In his recently published book, ''Strangers to Ourselves,'' Wilson argues that the real key to our behavior lies in a part of the brain known as the adaptive unconscious. Evolved perhaps before consciousness itself, it is the realm responsible for such indispensable cognitive skills as acquiring language, sizing up situations quickly, detecting signs of danger, sussing out relationships -- skills that everyone uses every day without even realizing it. Think of the adaptive unconscious as the generator in the basement that hums along unnoticed, but without which little could happen.

Mere words, alas, may not grant us any access to its workings. Consider statements like ''I'm doing this because I'm angry at my mother,'' ''I'm doing this because I love money'' or ''I'm doing this because I'm an extrovert.'' To some, they indicate a commendable degree of self-awareness. To Wilson, they are little more than deflective narratives, consoling fictions that justify our behavior without providing true insight into its origins. Trying to use such pat explanations to shed light on our deepest motivations is ''analogous to trying to see how our own kidneys work,'' he says. ''We just don't have that window. We may be misled as to what we feel by putting our feelings into words.'' Wilson conducted a number of experiments in which he asked people how they felt about their mates, then asked them to articulate the reasons they felt that way. He found that the very act of trying to explain those feelings often altered them, for better or worse.

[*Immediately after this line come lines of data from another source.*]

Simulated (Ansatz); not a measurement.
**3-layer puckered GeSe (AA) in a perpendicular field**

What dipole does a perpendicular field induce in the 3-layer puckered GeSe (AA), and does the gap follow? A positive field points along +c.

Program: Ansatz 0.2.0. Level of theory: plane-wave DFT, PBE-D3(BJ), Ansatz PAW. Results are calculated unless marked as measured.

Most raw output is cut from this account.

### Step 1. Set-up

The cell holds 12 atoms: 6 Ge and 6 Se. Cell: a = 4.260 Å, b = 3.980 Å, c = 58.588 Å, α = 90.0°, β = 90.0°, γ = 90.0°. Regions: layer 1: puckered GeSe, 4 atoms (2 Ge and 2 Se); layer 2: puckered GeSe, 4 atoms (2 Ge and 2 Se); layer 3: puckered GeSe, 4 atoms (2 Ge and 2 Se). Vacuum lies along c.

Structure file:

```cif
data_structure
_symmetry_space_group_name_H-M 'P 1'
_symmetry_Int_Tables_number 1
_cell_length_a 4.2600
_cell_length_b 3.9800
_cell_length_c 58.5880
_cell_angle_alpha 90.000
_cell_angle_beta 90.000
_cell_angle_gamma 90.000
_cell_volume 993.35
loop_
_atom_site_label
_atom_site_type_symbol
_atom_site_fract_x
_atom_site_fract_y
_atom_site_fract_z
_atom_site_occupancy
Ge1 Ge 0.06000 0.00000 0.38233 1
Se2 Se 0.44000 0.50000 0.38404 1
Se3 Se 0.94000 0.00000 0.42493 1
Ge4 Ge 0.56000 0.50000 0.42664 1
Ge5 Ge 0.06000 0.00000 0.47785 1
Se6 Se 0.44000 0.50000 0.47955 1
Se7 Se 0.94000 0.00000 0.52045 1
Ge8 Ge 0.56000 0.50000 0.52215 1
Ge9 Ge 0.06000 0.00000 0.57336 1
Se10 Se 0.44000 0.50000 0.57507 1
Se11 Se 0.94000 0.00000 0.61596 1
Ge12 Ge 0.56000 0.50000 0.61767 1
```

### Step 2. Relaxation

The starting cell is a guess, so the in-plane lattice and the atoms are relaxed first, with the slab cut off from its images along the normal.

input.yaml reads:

Talking in detail about your feelings is, however, the essential tool of psychotherapy. How to gain self-knowledge if not through the flow of words (like ''mother'' and ''controlling'')? Wilson advocates restoring credence to those gut reactions that psychotherapy has taught us to regard as insufficient or superficial. ''We learn about ourselves by drawing inferences,'' he says. In practical terms, that means closely observing our conduct and gauging our effect on others, rather than dissecting our own thoughts ad infinitum.

Analysands who have grown weary from the effort of constant self-examination may breathe a sigh of relief -- as, perhaps, their mothers may.